Evan Slater and Maggie Gross

We strive to think about creative more broadly, understanding what’s important to a company— whether it’s immediate sales, brand equity, or some other objective—and identifying the right channels accordingly. When we think more strategically and creatively about larger business goals, we see much broader opportunities to connect with customers. There are many parts of any business—the call center, product packaging, logistics, front-line employees—that ultimately affect the brand and the way the customer experiences it. By putting strategy at the core of everything we do, we can identify new, more effective, less expected places to reach people. We can then apply creative resources to those areas—in addition to campaigns in other media channels—to reach consumers in a more integrated, meaningful way.

What is your approach to the creative process? How do you make it more strategic?

Gross: We start by discussing business problems, not channel problems. Clients often approach agencies with a channel brief—a request to create a TV commercial or a social campaign, for example. We’d much rather have a conversation about the broader business needs, because that often leads us to suggest a different channel or method that ultimately can be more effective.

From there, we take a very collaborative approach. At many agencies, the strategy team will work on a brief and then hand it off to the creative team, which works on it before presenting it to the client. There are variations on that process, but too often the handoffs between disciplines result in a disconnect between the business need and the creative output.
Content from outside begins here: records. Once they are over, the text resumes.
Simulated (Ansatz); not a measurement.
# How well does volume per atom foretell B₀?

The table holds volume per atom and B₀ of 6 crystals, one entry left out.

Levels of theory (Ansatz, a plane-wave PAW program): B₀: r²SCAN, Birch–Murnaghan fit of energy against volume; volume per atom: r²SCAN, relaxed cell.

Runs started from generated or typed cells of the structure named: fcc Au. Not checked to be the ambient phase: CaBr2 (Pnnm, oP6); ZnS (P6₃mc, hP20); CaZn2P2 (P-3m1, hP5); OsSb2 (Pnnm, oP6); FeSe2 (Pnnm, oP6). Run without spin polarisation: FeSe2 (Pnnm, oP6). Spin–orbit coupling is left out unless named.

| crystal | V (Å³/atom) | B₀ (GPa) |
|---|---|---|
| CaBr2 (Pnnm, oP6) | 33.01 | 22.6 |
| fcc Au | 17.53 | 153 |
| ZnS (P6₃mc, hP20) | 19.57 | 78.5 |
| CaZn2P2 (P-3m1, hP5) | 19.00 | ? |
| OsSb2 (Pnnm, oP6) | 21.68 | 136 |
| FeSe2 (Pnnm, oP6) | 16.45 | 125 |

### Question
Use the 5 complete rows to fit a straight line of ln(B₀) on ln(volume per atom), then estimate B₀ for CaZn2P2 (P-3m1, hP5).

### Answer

How do you avoid that disconnect?

Slater: We’re in constant communication throughout the entire process. We work together to discuss data insights that could feed creative strategies. There’s no big reveal, where Maggie and her team present their vision to my team or vice versa. This doesn’t mean we’ve merged the disciplines; our strategists and creatives still have specific responsibilities and are specialists in what they do. But they work together with a unified goal in mind—solving that business problem. Business insights are part of the creative; there’s no divide where one starts and the other one ends.

When hiring, what skills and experience are you seeking?

Gross: For strategists, we look for people who have a solid understanding of quantitative data and can generate ideas based on it. That’s mandatory, because an idea that’s not rooted in data is just a hope. For more experienced hires, we look for candidates who understand how to use analytical techniques such as regression analysis.

As for previous experience, we want candidates who have worked in brand, digital, or communications strategy. The more of those boxes they can check, the better. Those might be high expectations, but we’ve found that strategists are happier when their ideas can have a broader impact because they’re relevant across channels.

Slater: We look for creatives with expertise in more than one channel, and with tonal range— people who can create work that is funny, heartfelt, inspiring, or whatever the brief requires. We want people who are willing to figure out new processes and who understand that every time they get a client brief, the answer may be different.

With your teams working in such close partnership, are there ever disagreements?

Gross: All the time—but that push-pull makes the work stronger and ensures it delivers on the client’s objectives. If a strategy isn’t broad enough to give the creative team the leeway it needs, the team lets us know. And if a creative’s idea isn’t based on the insights we’ve determined will drive the client’s business, we work through it. Collaborating so closely allows us to discover new opportunities as part of the creative process. We validate ideas as we go, rather than using the original brief as a creative guillotine. Effective advertising is equal parts data-driven insights and inspired ideas—having an ongoing partnership between a strategist who’s thinking about the business and a creative who’s in lockstep.